Alice: Madness Returns picks up eleven years after the original game and we quickly learn that Alice is still not right in the head. Alice still suffers from survivor's guilt after her family was killed in a deadly fire, so she must go back to Wonderland in order to heal herself and find out the real cause of her family's death.
You see, the official story is that the deadly fire was started by a cat that had knocked over a lamp. As you go on your journey in Wonderland though, you come to discover that Alice's memories aren't matching up with the "official story."
I won't really be touching too much on the story, as Samit Sarkar did that himself recently. Instead, I'll be focusing more on the core gameplay and controls.
Alice: Madness Returns (PlayStation 3, Xbox 360 [previewed], PC)

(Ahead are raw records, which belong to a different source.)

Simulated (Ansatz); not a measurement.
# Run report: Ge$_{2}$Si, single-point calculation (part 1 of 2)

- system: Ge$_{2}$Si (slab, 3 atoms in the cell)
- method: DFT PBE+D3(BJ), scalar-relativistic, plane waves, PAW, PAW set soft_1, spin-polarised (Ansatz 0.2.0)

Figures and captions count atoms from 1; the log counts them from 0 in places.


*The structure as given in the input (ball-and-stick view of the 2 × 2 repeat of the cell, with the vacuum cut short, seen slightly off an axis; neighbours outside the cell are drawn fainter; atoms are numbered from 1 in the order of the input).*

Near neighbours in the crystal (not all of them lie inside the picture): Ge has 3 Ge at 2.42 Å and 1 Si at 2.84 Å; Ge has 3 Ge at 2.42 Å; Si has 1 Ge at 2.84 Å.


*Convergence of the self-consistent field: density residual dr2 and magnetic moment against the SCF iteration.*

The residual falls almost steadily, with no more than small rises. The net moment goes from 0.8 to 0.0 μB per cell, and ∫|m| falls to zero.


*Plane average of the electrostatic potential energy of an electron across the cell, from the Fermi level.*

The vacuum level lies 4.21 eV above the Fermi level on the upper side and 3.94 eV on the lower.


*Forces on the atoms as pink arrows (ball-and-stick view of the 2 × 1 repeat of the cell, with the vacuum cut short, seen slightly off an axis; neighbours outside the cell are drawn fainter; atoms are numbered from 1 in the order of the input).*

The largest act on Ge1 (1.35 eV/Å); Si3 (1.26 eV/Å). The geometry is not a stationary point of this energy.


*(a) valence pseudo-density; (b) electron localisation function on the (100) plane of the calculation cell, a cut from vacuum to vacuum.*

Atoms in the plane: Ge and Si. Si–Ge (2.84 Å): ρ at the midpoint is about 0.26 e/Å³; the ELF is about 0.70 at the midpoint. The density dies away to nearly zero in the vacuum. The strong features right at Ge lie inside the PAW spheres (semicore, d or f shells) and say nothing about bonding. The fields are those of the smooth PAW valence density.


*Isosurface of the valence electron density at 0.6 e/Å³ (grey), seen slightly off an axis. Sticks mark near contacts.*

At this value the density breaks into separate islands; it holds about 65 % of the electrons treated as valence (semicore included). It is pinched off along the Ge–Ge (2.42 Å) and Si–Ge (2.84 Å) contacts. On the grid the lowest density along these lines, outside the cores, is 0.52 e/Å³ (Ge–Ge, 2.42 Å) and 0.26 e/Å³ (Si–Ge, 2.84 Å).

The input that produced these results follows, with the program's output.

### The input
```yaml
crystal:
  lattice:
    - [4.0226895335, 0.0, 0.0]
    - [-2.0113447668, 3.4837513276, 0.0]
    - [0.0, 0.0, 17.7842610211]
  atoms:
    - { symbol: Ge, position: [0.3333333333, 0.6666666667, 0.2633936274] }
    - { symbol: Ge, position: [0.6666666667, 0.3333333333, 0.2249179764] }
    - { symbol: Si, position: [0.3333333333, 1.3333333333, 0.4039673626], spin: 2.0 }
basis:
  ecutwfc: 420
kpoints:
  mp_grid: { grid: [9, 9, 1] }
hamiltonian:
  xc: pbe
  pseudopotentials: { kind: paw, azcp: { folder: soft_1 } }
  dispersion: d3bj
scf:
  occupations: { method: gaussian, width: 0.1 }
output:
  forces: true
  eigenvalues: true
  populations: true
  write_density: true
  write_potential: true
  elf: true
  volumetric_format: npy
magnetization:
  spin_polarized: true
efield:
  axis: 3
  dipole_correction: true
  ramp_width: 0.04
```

Alice begins her adventure in the Hatter's domain, and like everything else in Wonderland, the place has gone through some extreme changes. All of the domains have gone through a shift in power and we come to discover later in the game that there's a huge power struggle going on in Wonderland. In the case of the Hatter's domain, it is now under the rule of the March Hare and Dormouse.
Immediately upon entering the first area, I was completely taken aback by the absolutely beautiful set piece. The visuals are just gorgeous, stunning and very surreal. Developer Spicy Horse wanted to make everything look like you're stepping into a painting, something they certainly pulled off.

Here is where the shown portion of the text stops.